Gestapo license plates

Batting around the idea of building a Gestapo sedan. Did they use "POL**** " police plates, like the Ordnugspolizei, or civilian plates? Any ideas? Also, would they have used that sinister gloss black or had Dunkelgrau paint scheme?

I get the impression that Gestapo was a subordinate unit within the SS:

specifically a part of the Sicherheitspolizei:

so I guess they would have used SP licence plates.

Trivia: Gestapo had what is nowadays called “qualified immunity” …

That being the case, the POL plates would probably be the bet. I remember reading that when Himmler took over the police, fire and air raid services all became “Polizei”. I know Feurwehr rigs had POL plates. I was thinking maybe they used civilian plates to keep the “secret” part. A car “POLICE” on it and two guys in suits inside tends to make one think “They suspect me.”…
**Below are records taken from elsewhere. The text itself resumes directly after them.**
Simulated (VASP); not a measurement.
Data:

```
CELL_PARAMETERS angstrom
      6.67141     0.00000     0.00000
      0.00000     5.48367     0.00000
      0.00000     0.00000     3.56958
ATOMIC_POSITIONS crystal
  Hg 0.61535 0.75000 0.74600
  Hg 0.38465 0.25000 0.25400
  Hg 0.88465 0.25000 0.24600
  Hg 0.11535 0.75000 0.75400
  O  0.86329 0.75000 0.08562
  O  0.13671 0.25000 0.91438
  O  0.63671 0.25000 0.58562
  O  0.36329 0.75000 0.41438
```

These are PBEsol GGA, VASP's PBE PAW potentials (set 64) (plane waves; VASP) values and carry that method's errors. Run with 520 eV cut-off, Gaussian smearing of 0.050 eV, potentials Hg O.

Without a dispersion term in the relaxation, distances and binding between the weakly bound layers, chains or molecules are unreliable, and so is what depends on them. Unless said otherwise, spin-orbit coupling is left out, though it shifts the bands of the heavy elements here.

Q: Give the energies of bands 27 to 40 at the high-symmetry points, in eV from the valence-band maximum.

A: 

Pol was used by uniformed police and emergency services

Secret police (including Gestapo) used SP.
When they went undercover they would not use vehicles with SP plates.
If they used vehicles at all they would have to be civilian and using gas-generators.
Gasoline/Petrol or diesel was reserved for the authorities so a car using those fuels would be suspicious

I too was working on the idea of a sort of SD-type arrest dio, albeit in 1:72; anyway, I came up with this image from somewhere which would seem to indicate Police registration plates:

Those guys running would be regular uniformed police, not the secret variety.

Secret police try to stay secret by not wearing uniforms.
If Gestapo officers occasionally wore a uniform for some officla occasion they would have been wearing SS-uniforms.

Saw your reply.
In the occupied areas they wore the field gray uniform of the SD.
The II CV was favoured by many, including criminals in pre-war France …

However: I would go with civilian plates even if civilian vehicles were rare, most having been requisitioned for military service.

Given that the SD (of which Gestapo and the KriPo were the two main parts) had their own license plate prefix it would be strange if they used Pol-plates when they were being official and visible.
Going sneaky they wouldn’t use neither SD- nor Pol-plates.

Not so; they are wearing SD insignia which could mean that some are indeed Gestapo, as I understand that when required to wear uniform (for whatever reasons) they wore SD stuff.

One might think that the SD, or all the Nazi security organisations, would use SS number plates but now I wonder.

For more covert operations I would have thought that the Gestapo would use civilian registered vehicles in order to blend in; their favoured workhorse in France being I believe the Citroen 11CV, however, never underestimate the German desire for order and a German registration would - bearing in mind this characteristic - make sense even at the expense of operational effectiveness perhaps. Mind you, as most policing (of occupied countries) was based on sheer terror, subtlety may not be required much.

Gestapo only operated in Germany → needed to be secretive → go in civvy-clothes and avoid swanning about in easily recognisable vehicles.

Found the caption

SD staff in occupied territory → not Gestapo since Gestapo only operated inside Germany.
Their kind of work in occupied territories was done by other departments of the SD

I raised the question on a page run by some German historians and got this, partial, answer:
“Die Gestapo in Stuttgart nutze vor allem das Kennzeichen des Stuttgarter
Polizeipräsidiums: III A - Nr.”
Gestapo in Stuttgart used the same license platse as the Stuttgart police,
III A [number]. They hid among regular police so anyone seeing them would be in doubt as whether it was regular police or Gestapo.

Here we usually rather call it the “Traction-Avant”, or even just “Traction” (on a side note there were also a 7 CV, a 15 CV and even a 22 CV variants…)

H.P.

Unfortunately, the Gestapo operated in occupied France as well…Klaus Barbie for instance was the head of the local Gestapo in Lyon :
https://en.wikipedia.org/wiki/Klaus_Barbie

H.P.

…and for another example, in Prague 1939 Karl Hermann Frank “…controlled the Nazi police apparatus in the Protectorate, including the Gestapo, the SD and the Kripo” (Wiki) :tumbler_glass:

@Frenchy @Dioramartin
You are right.
My mistake, I trusted one single source,

Been there done that, repeat offender. Apropos nothing, Gestapo is an anagram of Postage :thinking: :tumbler_glass:

Well, they did arrange one way transportation, totally and completely without any ‘return to sender’ option …

hmmm & things got sticky if they got onto you :roll_eyes: :tumbler_glass:

Tim - just what are on??!!

Tempranillo, what of it? :wine_glass: :wine_glass::wine_glass:

That was meant to read “Tim - just what are you on?” - but I’m sure you get my drift!